If you ever catch me at an Indian buffet, you will notice that I will pile my plate with naan. I absolutely love my bread carbs, and naan is no exception.
Seems silly to do this since there’s a plethora of curries, and stews to eat, but I think the soft and fluffy bread that soaks up all of that is what makes a great supporting character.
WHAT IS NAAN?
Naan is a yeasted flatbread that is commonly found in Western and Southern Asia. It’s traditionally cooked in a tandoor.
Naan is similar to pita bread, and is served hot with brushed melted butter on top prior to serving.
It is served as an accompaniment to stews and curries, or used to scoop foods.
HOW TO MAKE NAAN AT HOME
It starts off with a simple dough. We’ll mix the dough in a mixer, like with any bread.
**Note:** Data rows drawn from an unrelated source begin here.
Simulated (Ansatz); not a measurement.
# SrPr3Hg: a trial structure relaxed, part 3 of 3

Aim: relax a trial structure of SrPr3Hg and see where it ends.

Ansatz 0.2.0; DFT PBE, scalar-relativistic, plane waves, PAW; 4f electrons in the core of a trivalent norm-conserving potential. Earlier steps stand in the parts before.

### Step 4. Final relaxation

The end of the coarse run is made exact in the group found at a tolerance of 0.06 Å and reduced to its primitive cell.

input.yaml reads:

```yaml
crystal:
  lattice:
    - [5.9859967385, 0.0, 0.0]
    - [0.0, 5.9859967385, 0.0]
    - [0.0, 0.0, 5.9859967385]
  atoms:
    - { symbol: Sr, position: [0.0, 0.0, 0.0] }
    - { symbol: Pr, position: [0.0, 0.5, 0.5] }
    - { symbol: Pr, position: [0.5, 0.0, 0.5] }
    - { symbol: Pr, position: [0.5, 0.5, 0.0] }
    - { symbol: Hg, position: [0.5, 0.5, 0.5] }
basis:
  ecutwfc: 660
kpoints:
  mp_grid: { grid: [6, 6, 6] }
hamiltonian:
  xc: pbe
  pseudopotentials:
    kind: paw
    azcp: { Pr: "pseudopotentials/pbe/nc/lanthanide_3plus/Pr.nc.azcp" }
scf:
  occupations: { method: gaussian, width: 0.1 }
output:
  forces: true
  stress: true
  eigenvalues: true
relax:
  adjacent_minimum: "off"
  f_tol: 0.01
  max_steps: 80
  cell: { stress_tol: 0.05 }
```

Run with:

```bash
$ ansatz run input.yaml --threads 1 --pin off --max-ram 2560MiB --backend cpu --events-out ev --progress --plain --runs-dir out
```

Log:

The dough comes together very easily. It is a moist dough, so keep extra flour on hand for dusting and for rolling out the naan.
After the dough rises, we’ll divide it into 8 balls, each approximately the same size.
Then, roll out each piece of dough t (traditionally into a teardrop shape), or an oval is fine.
TIP: Because it can get a little sticky, I like to place the rolled out naan onto a piece of parchment. That way, when you transfer it to the frying pan, you won’t have any sticking issues.
Next, preheat a cast iron pan over med-high heat and then place the dough in. Cook for 1-2 minutes, and flip.
Brush the naan with melted butter and garnish with cilantro.
MY MUST-HAVE INGREDIENT
My secret ingredient is yogurt. I’ve tried making naan without it in the past and it just doesn’t taste same. The yogurt lends a little acidity and helps the dough stay soft. It’s the key to keeping the naan soft and pliable.
HOW TO KEEP NAAN SOFT
This homemade naan is best served hot and fresh. However, if that’s not feasible — after cooking, keep it covered and wrapped in a clean linen. That helps it from drying out.
When ready to serve, drape a damp paper towel over top of the naan and pop it in the microwave for 20 seconds, to warm up.
VERSATILE AND DELICIOUS
I love the versatility of bread, and naan is no exception. Enjoy the warm, soft and puffy naan as is, with curries, stews, (aloo gobi, butter chicken, etc) or even use it as a wrap (mmmm butter chicken wrap, anyone)?
What is your favourite type of bread? Try the soft and fluffy naan recipe out and tag me on Instagram @siftandsimmer or leave me a comment below!
Soft & Fluffy Naan
For accuracy and precision in baking recipes, use weight (metric) measurements when available.
- 2 ¼ C all-purpose flour + extra for dusting
- ½ C warm water
- 1 tsp active dry yeast
- 1 tsp granulated sugar
- ½ C Greek yogurt the thick type
- 1 Tbsp avocado oil
- ½ tsp sea salt + extra for sprinkling
- 1 Tbsp salted butter melted
- In a stand mixer bowl, add all the ingredients together and knead for about 10 minutes on low speed until the dough comes together and is shiny and smooth.
- Place the dough into a lightly greased bowl, cover it with plastic wrap and let it rest in a warm area to double in size.
- Dust the work surface with flour and divide the dough into 8 pieces.
- Use a rolling pin to flatten to a circle of about about ⅛" inch thickness or tear-drop shape, and set onto a large piece of parchment paper. Repeat with the remaining dough.
- Heat up a dry frying pan or cast iron skillet over high heat.
- Place the dough onto the skillet/fry pan and cover with a lid. Cook for 2 minutes, and use a pair of tongs to flip and cook for another minute.
- Remove the naan and place in a clean linen. Brush the top of the naan with salted butter using a pastry brush and garnish with extra sea salt and cilantro if desired. Cover with the linen to keep warm.
- Serve with rice, curries, and stews.
The nutritional information provided should be considered as approximate and is not guaranteed. Please use your best judgment to ensure food is safely prepared and/or a good fit for your diet.